Giants tight end Darren Waller stands on the sidelines during...

Giants tight end Darren Waller stands on the sidelines during the second half of an NFL preseason game against the Panthers on Aug. 18 at MetLife Stadium. Credit: AP/Bryan Woolston

On Monday night, the Giants scored three points. 

Tight end Darren Waller was targeted only once in the first half before the game got out of hand. 

His reception went for five unimpactful yards. 

Predictably, Waller wasn’t thrilled after the game, which the Giants lost, 24-3, to the Seahawks. 

The first four games of the season have hardly measured up to the Giants’ own expectations. 

Waller is the personification of that. 

“All I can do is execute the game plan they put in front of us,” Waller said in the locker room after the game. “As a playmaker, I can’t just go home and go to sleep knowing what I’ve done in the league and what I’m capable of. It’s tough.” 

There’s also this: On the 97-yard pick-six in the third quarter by Seattle rookie Devon Witherspoon that essentially ended Monday’s game, Waller was open in the end zone. 

Could that score have changed the game? 

That’s impossible to know. But it could not have hurt. 

Whatever identity the Giants seemed to be cultivating in the months leading up to the regular season is now moot. 

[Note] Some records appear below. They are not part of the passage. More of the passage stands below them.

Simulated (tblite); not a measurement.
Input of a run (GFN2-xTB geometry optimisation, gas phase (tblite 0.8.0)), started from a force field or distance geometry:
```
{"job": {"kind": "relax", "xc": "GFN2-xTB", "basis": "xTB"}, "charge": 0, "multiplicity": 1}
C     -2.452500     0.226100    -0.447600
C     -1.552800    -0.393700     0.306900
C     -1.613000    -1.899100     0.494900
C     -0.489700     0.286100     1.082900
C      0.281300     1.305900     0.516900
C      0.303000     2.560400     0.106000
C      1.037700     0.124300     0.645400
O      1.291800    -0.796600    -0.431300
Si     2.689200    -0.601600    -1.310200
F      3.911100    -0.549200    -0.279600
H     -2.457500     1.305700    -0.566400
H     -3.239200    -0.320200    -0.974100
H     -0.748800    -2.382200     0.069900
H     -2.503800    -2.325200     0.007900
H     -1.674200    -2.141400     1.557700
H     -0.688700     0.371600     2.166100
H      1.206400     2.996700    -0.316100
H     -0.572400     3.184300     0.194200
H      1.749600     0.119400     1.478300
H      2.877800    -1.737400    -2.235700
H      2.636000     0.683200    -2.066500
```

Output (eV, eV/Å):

Right now, their identity is their record (1-3). 

If it’s not a crisis, in NFL parlance, it’s close. 

“When you’re in this position, you tell it like it is, and you have to move on to next week,” coach Brian Daboll said. “You can’t focus on stuff that happened in the past. We got to play better. We got to coach better on game day.”  

All of this is something Waller didn’t see coming. 

“I never take the field expecting to put a performance like that on display, not on any team I’ve ever been on,” he said. “I approach the field with the mindset of trying to get out there and dominate. The offense is just not good enough in all facets. I don’t even have anything to say. It’s just not good enough.” 

The question is why. 

“I really don’t know,” Waller said. “I see the talent, the guys that we got. I see the type of vision we had [starting] in the spring, the excitement we had on offense. I just don’t know. I don’t got a lot of words right now. I’m sorry. I don’t got the answers. I can’t tell anybody else how to do their job. All I can do is do what I’m asked to do and try to execute that.” 

It seems obvious that if the Giants are to turn their season around, targeting Waller will have to be part of the solution. 

“All I can do is present myself as open to the quarterback,” he said. “I’m not in control of whether the ball comes to me. All I can do is do what I’m asked to do and try to execute that.” 

While the Giants were scoring only a field goal, Waller said he wished he could have done more.  

“As a playmaker, that’s a tough pill to swallow,” he said. “One catch. All I can do is go out there and try to execute the plan they put in.”  

Waller had to spend some of his snaps trying to help a Giants offensive line that was overwhelmed at times by the Seahawks, who totaled 11 sacks. 

“Again, not the start that we had hoped for, we had worked for, but a long road ahead and a lot of improvement to be done,” Daboll said of being 1-3. “My thinking is come back ready to work and talk about the things we need to improve and go out there and improve and ultimately play better on Sunday.”